That is a lesson the government of Israel's
Prime Minister Ariel Sharon might heed as it continues to occupy
the West Bank and Gaza at a cost that threatens to destroy the
Israeli economy, impoverishing both occupiers and occupied. The
moral of the story also might encourage U.S. President George
W. Bush's administration to influence Israel's economic policies.
For the second year in a row, Israel's
GDP has contracted. Unemployment overall is 10.8%; it is more
than double that rate in Israeli Arab towns. Over 300,000 Israelis
are jobless. According to government reports, 1.2 million Israelis--one-fifth
of the population--now live in poverty. The official poverty
line income is $934 a month for families with two children. The
number of poor families has risen 30% in the past 14 years and
the number of children in poverty 50%. Some 27% of Israel's children
are officially designated poor.
While poverty is growing among Israelis,
it is definitive among the Palestinians. Over 50% of the West
Bank and Gaza populations are jobless, and 75% of Gaza's residents
live on less than $2 a day. The U.S. Agency for International
Development found that 13.2% of Gaza's children and 4.3% in the
West Bank suffer from what it called "body wasting"

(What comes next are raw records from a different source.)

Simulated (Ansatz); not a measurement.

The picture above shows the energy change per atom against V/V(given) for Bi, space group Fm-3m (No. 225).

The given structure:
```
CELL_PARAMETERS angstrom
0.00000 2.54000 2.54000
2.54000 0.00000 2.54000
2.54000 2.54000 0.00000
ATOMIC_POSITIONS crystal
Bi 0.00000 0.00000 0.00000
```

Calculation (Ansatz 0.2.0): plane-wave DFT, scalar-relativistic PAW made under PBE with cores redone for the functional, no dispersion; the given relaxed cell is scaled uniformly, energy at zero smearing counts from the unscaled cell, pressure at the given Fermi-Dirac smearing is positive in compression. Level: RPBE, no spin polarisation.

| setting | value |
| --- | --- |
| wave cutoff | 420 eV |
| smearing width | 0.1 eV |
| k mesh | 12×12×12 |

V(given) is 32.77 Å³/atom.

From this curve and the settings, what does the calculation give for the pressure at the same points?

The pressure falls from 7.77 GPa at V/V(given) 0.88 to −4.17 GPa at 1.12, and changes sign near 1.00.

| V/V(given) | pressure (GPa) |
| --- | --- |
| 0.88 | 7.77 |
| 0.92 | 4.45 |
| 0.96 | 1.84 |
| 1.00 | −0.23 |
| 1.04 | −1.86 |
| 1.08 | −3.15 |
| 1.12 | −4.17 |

or inadequate nutrition. Almost one in five children has moderate
anemia.
The settlements are a massive drain on
the Israeli budget. Aside from the cost of deploying the Israel
Defense Forces (IDF) to guard the settlements, a vast network
of special roads labeled for "settlers only" has been
constructed, along with an enormous water and electrical power
infrastructure. Tel Aviv also subsidizes the 220,000 settlers
(plus the 200,000 in East Jerusalem). Mortgage rates in the occupied
territories are one quarter of those in Israel, education is
subsidized, and settlers receive a 10% break on their income
taxes plus a 7% discount on their social security.
According to Peace Now, the occupation
costs the Israeli government about $1.4 billion a year, a figure
that will surely rise with the continued expansion of the settlements.
According to the Associated Press, Sharon told his Cabinet ministers
June 22 that despite the directives of the multilateral Road
Map for Middle East Peace, construction would continue "quietly."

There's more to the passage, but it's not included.